Pico Iyer
The Inner World Is a Great, Undiscovered Terrain
“The point of gathering stillness is not to enrich the sanctuary or the mountaintop, but to bring that reality into the motion, the commotion, of the world.” Wanderer and writer Pico Iyer on outer stillness as an essential catalyst to a rich inner life.
Guest
Pico Iyer is the author of many books, including The Global Soul: Jet Lag, Shopping Malls, and the Search for Home, The Open Road: The Global Journey of the Fourteenth Dalai Lama, and The Art of Stillness: Adventures in Going Nowhere. His latest is A Beginner's Guide to Japan: Observations and Provocations.
Transcript
KRISTA TIPPETT, HOST: In so many ways, I see the new dynamics of spiritual life in our time as gifts to the wisdom of the ages, even as they unsettle the foundations of faith as we’ve known it for what feels like forever. The transfer of knowledge across boundaries of religion and culture and science is strengthening the efficacy of spiritual technologies. It is making the practice of virtues, indeed the elements of righteousness, more humanly possible.
So is the profusion of ways modern people are finding to explore what the wise writer Pico Iyer, one of those people who routinely retreat to a hermitage, calls the “inner world” and the “art of stillness.” Our greatest aspirations and virtues have always relied on a measure of inner equanimity. And this is something many of us are learning to tend better, more consciously, precisely as the noisy world feels like it is pulling us apart.

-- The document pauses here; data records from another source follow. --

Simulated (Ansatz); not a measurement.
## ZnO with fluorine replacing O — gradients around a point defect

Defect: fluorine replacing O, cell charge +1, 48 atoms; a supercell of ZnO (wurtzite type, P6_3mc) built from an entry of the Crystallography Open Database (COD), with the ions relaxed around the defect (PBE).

Pico Iyer is not a spiritual teacher or even, he says, a spiritual person per se. But with degrees from Eton, Oxford, and Harvard, and a quintessential lineage in the 21st century’s global spiritual melting pot, he’s lavishly equipped to bridge intellectual and spiritual worlds. In his family life and his full name — Siddharth Pico Raghavan Iyer — there are influences of the Buddha, a Renaissance Catholic heretic, Hindu priestly culture, and theosophy.
PICO IYER: I grew up traveling a lot — first being born to Indian parents in England, and then we moved to California when I was seven. And in those days, it was actually cheaper to continue getting my education in England and flying back to my parents in the holidays than to go to the local private schools. So from the time I was nine, I was living on planes and flying across the North Pole to school by myself. And then when I was loose upon the world in my 20s, I quickly, literally tried to map the world and to see as many places as possible and try to take in — I always remembered that I felt I was part of the first generation ever to be able to wake up one morning and to be in Tibet or Bolivia or Yemen the next day. My grandparents couldn’t have imagined that.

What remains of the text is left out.